Standing on the banks of the Colorado River in Yuma today, it is hard to imagine the river in its original, untamed state. Yet, in the days before dams were constructed up and down its length, the waters of the Colorado shaped the
geography – and history – of the entire Southwest.

In those days, the full volume of water that now sustains life in seven western states and two countries ran by Yuma’s doorstep – and often ran wild. The course of the river was unpredictable from year to year and from season to season, and in the table-flat floodplains where it met the Gila, the riverbed often stretched across 15 miles of silty bottoms laced with unexpected back channels and even pockets of quicksand. Getting across was no easy matter, even when the river was not in flood.

But at the place that would become Yuma, two outcroppings of granite held their place against the river’s might and squeezed it into a narrower channel. Here the waters ran swift, but the banks held firm and the passage was, if still hazardous, at least predictable. So from the time the earliest people came to the area, this was known as the easiest and safest place to cross the river: the Yuma Crossing.

Early Explorers
The first Europeans arrived in the Yuma area in 1540 – some 80 years before the Pilgrims set foot on Plymouth Rock – when Spanish expeditions led by the Hernando de Alarcon and Melchior Diaz sailed up the Colorado from the Sea of Cortez. They noted the natural crossing of the Colorado as a potential site for settlement because of its strategic location.

But these Spanish explorers also found thriving communities already in existence along the banks of the river – ancestors of the present-day Quechan and Cocopah tribes – hunting, fishing and growing crops. The explorers called the Indians the Yumas, from the Spanish word for smoke (humo), because smoke from their cooking fires filled the valley as the Spaniards surveyed the Crossing from “Indian Hill.”
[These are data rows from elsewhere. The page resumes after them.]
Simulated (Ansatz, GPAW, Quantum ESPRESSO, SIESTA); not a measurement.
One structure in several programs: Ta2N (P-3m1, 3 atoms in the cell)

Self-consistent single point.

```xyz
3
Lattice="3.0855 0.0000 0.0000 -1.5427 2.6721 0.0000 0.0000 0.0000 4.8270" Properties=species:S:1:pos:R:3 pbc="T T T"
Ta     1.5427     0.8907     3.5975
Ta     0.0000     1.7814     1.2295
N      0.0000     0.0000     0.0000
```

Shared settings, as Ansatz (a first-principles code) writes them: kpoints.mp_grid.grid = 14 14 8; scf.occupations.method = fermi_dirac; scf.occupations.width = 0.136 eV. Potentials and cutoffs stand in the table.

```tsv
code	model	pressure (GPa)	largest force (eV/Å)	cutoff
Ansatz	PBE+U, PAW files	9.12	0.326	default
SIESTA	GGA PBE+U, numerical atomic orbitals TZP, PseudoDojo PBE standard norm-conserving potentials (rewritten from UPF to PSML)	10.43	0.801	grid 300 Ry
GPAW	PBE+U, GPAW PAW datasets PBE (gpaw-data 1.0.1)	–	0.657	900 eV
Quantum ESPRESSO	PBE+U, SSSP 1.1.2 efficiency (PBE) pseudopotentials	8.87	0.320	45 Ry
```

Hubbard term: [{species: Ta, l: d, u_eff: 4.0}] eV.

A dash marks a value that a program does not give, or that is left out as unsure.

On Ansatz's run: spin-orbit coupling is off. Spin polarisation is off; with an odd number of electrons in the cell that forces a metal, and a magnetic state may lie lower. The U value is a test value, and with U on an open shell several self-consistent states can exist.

Early expeditions aside, the Indians of the Yuma area were left largely undisturbed until the 1680s, when Father Eusebio Kino arrived in Sonora to establish missions and convert the native people to Christianity. Father Kino’s expeditions throughout what is now Arizona, New Mexico and California mapped an area 200 miles wide and 250 miles long, including what is now Yuma County. He led the first land expedition to Baja California, confirming that it is a peninsula, not an island.

It was not until 1774 that Yuma became firmly fixed on maps of New Spain. That is when the viceroy of New Spain charged the captain of the presidio at Tubac (near present-day Tucson) with finding a practical overland route from Sonora to northern California. Juan Bautista de Anza arrived in Yuma in January and established relations with the Quechans, who controlled the river crossing.

That friendly contact proved critical to the survival of Anza’s men when the expedition became lost in the wilderness of sand dunes to the west and was forced to retrace its steps to the banks of the Colorado. It was not until the end of March that Anza and some of his men finally arrived at Mission San Gabriel (near present-day Los Angeles). But it was the Anza Trail – through the Yuma Crossing – that opened the way for Spanish settlement of Alta (upper) California. In terms of the larger world, Yuma was “on the map.”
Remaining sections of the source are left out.